It was interesting to me at the time that even though Georgia Continental and Automatic Electric were controlled by the same group, they opted to install a new manual common battery exchange in Winder rather than convert it to dial operation. Again, not everybody was convinced that automatic service was for everywhere in 1951. In this case, however, an Automatic Electric main distributing frame was installed with Automatic Electric's own protectors, rather than a Cook frame. At least the owners were getting some of the equipment from their own Automatic Electric Company. The dials on the toll positions were also Automatic Electric, rather than Kellogg. (Just a few years later Automatic Electric discontinued their own MDFs and protectors and standardized on Cook products. I had moved on and was working at Cook Electric in 1963 when that happened).
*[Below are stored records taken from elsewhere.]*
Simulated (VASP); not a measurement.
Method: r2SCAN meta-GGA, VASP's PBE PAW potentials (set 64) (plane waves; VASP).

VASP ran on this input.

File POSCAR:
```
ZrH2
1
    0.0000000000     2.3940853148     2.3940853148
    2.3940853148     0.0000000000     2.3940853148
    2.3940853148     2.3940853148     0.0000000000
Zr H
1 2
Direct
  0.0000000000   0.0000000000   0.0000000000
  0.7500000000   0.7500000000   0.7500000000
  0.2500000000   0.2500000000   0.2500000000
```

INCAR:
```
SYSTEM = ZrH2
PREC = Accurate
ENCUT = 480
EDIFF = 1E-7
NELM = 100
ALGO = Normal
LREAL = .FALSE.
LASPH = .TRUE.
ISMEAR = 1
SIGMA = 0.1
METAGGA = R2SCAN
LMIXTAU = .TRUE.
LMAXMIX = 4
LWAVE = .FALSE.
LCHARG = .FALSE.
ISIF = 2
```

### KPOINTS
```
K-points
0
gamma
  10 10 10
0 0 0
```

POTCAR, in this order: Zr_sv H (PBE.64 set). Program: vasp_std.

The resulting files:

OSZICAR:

While working on this installation in Winder, it was announced that International Telephone and Telegraph Corporation had purchased a substantial minority interest in Kellogg. Jim Kellogg, grandson of the founder Milo G. Kellogg, was president of Kellogg at that time. A few months later ITT purchased the remainder of Kellogg and it became a division of ITT. Subsequently it was renamed ITT Kellogg and sometime later the name "Kellogg" was dropped and it became ITT Telecommunications.

Completion of the Winder installation took the remainder of the summer. In fact it wasn't quite completed when I had to head back to Michigan and start my first year of electrical engineering at the University of Michigan in Ann Arbor. I rode the Louisville and Nashville railroad to Chicago, and the New York Central back home to Michigan. I had saved enough to pay for my first semester and a large part of the second semester. I worked part time as a switchboard operator on Michigan Bell's Western Electric PBX in the dormitory during the school year to pay for the balance of the second

This was the first of 3 summers I worked for Kellogg while going to college. The second summer I installed a 30 line Kellogg Relaymatic in Johnsville, KY and a 750 line type 1040 Crossbar for Central Iowa Telephone Company in Forrest City Iowa. I remember that Forrest City was a predominantly Norwegian community, where people were very warm and friendly to strangers, but sensitive to not wanting to be confused with Swedes. The 3rd summer was installing another 750 line type 1040 Crossbar for Central Iowa Telephone Company in Emmetsburg, Iowa. Emmetsburg was largely an Irish community. I still keep in touch with a fellow installer, long since retired, who worked with me on the Emmetsburg installation. Both of these were manual common battery to dial conversions. Forrest City had an old Stromberg Carslon manual board. Emmetsburg had a fairly new Kellogg super service manual board.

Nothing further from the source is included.